USA (13), Japan (12) and UK (9) are the three countries with the most companies on the water A List.

Some of the key highlights of the report are that “Companies committed to US$23.4 billion of investment in water projects in 2017 such as desalination plants, reclaiming wastewater or improved irrigation to avoid droughts - across 1,000 projects in 91 countries” and “In India, companies are spending heavily to mitigate the risk of water supply with Tata Steel US$38 million, ITC along with MNCs like Diageo, L’Oréal, and Symrise AG also reporting spends in millions”. The report also adds, “The energy sector continues to be the biggest laggard, 101 out of the 138 energy companies asked to disclose failed to do so.  Exxon Mobil and Royal Dutch Shell are among those companies persistently failing to reveal water data to investors via CDP” and that “7% of companies including Diageo (UK), Colgate Palmolive (USA) and Nestle (Switzerland) are now putting a higher price on water internally to reflect its increasing business cost.”

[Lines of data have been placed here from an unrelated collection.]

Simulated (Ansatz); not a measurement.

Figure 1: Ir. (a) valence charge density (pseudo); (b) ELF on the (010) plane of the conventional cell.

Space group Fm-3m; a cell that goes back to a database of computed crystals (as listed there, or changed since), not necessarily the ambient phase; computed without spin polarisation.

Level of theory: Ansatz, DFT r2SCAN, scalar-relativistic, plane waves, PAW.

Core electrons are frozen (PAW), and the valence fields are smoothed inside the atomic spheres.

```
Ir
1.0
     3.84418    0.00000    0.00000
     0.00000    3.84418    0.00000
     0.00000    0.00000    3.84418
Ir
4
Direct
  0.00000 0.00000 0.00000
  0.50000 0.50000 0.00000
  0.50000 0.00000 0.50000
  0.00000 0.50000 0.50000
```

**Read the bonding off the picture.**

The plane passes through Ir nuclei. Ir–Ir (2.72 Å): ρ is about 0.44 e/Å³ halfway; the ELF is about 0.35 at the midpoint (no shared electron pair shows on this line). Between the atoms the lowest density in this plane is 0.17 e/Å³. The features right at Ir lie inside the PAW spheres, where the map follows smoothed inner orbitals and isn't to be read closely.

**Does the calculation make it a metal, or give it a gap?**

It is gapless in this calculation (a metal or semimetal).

A group of 53 companies, (7%) are establishing internal values on the water that account for social and environmental costs and benefits that are often absent from pricing and decision making. The report states that when water is undervalued, the business case for action is often misunderstood or difficult to see.

“From Bangladesh to Peru and the US, climate risks - and in particular water risks - have been very real in 2017. From storms to droughts, and floods to forest fires, the damage has been enormous. It is, therefore, encouraging to see a growing number of water leaders coming to the fore. South Pole Group believes companies need to continue to improve their understanding, management, and transparency of water risks, in order to help inform better decision making. Together with CDP, we are committed to delivering a water-secure world”, said Renat Heuberger, CEO, South Pole Group, CDP's water scoring partner.

Paul Simpson, CEO, CDP said, “The stakes are high as we assess corporate progress towards a water-secure world. From brand damage to disrupted supply chains, increased operating costs to constrained growth, water security is now big business and poses increasingly significant threats and opportunities to global firms. Our research shows more large corporations rising to the challenge with the number of A List companies nearly tripling in a year and 7% using internal accounting to assess the true value of water to their business. Congratulations to those organizations leading the way.”

The report is based on data disclosed to CDP by 742 organizations in response to requests from 639 institutional investors with $69 trillion in assets. They are part of a wider pool of 2,025 organizations worth approximately US$20 trillion in market capitalization that reported on water management to CDP this year. These companies collectively withdrew 5.6 billion mega-litres of water this year, more than the volume of Lake Michigan. Thirty-four purchasing organizations with a combined annual spend of US$1 trillion also put their name to this year’s disclosure requests.

(Source: CDP Global Water Report 2017)

In total, 4,653 companies were asked to report to CDP on their water activities in 2017, with a 44% response rate.  Whilst reporting progress should be celebrated, over half of requested companies fail to disclose and provide their investors and customers with water risk and opportunity data.  According to the G20, global water investment of US$6.4trn is required from the public and private sector to meet UN Sustainable Development Goal targets by 2030.

“Companies in India increasing report that both quality and quantity issues are constraining their business. With uncertainty in monsoon rains and declining water availability, many companies have stepped up water conservation efforts in close collaborations with stakeholders in their watersheds and river basins. However, many more initiatives are required which include incorporating the true value of water into their core business strategy. To extend PM Narendra Modi’s call to action -- not only do we need ‘more crop, but also more product, per drop of water’”, said, Damandeep Singh, Director, CDP India.